Tuesday, September 23, 2003

Antitrust News: Clarett Sues NFL

While not a surprise, this is still disappointing:
Suspended Ohio State tailback Maurice Clarett sued the NFL on Tuesday, asking a judge to throw out a league rule preventing players from entering the draft until they have been out of high school three years.

Clarett, who rushed for 1,237 yards and led Ohio State to a national championship last year as a freshman, is not eligible for the draft until 2005 under current rules.

The suit, filed in Manhattan federal court, claims the NFL rule violates antitrust law because it is separate from the NFL's current collective bargaining agreement with its players' union.

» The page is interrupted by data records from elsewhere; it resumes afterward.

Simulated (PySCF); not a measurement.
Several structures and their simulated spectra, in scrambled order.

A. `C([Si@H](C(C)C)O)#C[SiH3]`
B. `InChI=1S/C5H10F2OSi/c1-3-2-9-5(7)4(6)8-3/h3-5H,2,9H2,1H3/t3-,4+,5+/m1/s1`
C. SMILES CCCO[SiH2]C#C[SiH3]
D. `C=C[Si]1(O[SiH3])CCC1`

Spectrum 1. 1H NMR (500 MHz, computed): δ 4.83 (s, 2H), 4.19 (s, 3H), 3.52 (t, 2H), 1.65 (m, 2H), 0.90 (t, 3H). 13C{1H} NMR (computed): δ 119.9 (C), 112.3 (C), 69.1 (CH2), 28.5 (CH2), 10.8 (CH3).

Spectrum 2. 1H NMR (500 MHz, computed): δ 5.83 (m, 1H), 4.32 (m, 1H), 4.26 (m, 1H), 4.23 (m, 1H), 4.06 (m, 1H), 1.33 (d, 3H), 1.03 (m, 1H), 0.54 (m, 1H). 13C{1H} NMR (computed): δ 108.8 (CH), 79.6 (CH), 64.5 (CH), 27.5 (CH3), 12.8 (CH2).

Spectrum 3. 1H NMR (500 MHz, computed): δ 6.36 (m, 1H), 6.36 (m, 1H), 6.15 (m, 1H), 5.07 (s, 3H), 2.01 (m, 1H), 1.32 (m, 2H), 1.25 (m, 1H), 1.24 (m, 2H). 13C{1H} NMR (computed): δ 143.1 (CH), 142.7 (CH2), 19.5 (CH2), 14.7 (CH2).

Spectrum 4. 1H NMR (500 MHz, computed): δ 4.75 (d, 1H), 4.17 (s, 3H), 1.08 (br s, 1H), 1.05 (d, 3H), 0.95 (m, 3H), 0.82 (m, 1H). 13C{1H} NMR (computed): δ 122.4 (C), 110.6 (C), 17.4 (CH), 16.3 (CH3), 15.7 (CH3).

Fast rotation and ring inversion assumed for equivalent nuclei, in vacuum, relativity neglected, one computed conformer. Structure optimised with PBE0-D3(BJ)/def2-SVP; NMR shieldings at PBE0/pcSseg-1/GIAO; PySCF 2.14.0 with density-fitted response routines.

"The rule is a restraint of amateur athletes who were strangers to the collective bargaining process," the suit says.
The first word of this report requires emphasis--"suspended". The only reason Maurice Clarett is going to court now is because he intentionally violated NCAA rules and got himself thrown off the Ohio State team. Yes, the NCAA promotes the immoral, anti-capitalist philosophy of "amateurism", and many of the association's rules are ill-conceived. But Clarett knew what he was getting into when he signed up. It was his choices that got him in trouble, and now he's seeking to deflect that blame onto the NFL, an innocent third party.

Many, if not most, sports media commentators will talk about Clarett's "right" to seek employment; few, if any, will speak of the NFL's right to decide its own rules in pursuit of the league's self-interest.